Fossett disappeared Sept. 3 after taking off in his Bellanca aircraft from a private airstrip owned by the Hilton family southeast of Reno. Neither he nor the aircraft has been found.

But the search ran up a total cost of more than $1.6 million. More than $600,000 of that came out of the National Guard's training budget. After the Hilton family contributed $200,000, that left the $419,232 which Adjutant General Cindy Kirkland said must be paid back or the guard won't have funding for training to get its unit of Blackhawk helicopters ready for deployment to Iraq in October.

The decision was postponed earlier this month so the state's internal auditors could look at how the search was managed. Auditor Bill Chisel told them there were questions raised by an expert from California who said the search "lacked an effective command structure."

Miller questioned whether anyone was properly monitoring expenses such as the extensive use of Blackhawk helicopters during the 17-day search. Those aircraft, he pointed out, cost $4,767 an hour to fly and account for about a half-million dollars of the total tab.

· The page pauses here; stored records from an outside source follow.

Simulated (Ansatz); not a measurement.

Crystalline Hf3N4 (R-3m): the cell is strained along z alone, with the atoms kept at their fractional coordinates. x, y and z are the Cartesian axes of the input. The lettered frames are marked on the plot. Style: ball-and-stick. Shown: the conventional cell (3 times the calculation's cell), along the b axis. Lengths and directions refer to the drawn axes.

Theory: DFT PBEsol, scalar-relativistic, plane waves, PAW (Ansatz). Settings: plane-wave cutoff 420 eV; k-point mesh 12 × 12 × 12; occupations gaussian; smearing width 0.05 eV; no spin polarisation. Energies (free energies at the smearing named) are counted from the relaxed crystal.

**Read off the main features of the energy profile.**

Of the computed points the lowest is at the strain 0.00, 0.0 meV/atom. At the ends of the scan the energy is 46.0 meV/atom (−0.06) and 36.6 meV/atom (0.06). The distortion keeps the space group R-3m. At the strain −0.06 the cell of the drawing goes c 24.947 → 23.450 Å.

Miller argued there were problems with the management of the operation, and problems getting paperwork that detailed how decisions were made to spend funds in the search,

No one has confirmed what will happen at the federal level if the state refuses to pay.

"Somebody was clearly writing checks the state can't cover," he said.

But in the end, Miller was the only one who refused to support making the payment from the state's main contingency fund. There is now just $7 million to carry the state through to the start of the 2009 Legislature.

Attorney General Catherine Cortez Masto agreed there were serious issues raised by the audit.

"But the Department of the Military, purely in this matter they are a support function," she said.

She said she was concerned the shortfall would limit vital training for that unit as it prepares for combat.

"For that reason and because they were purely support personnel, I do not feel they should be penalized."

She indicated, however, that the problems uncovered by the audit must be dealt with.

Gov. Jim Gibbons, who chairs the board, agreed and voted with Masto to approve the payment. He said after the meeting he has met several times with his director of public safety and head of emergency management as well as Guard officials and that they are working on a tighter and better set of policies for managing search and rescue operations.

The issue now goes to the legislative Interim Finance Committee which meets today.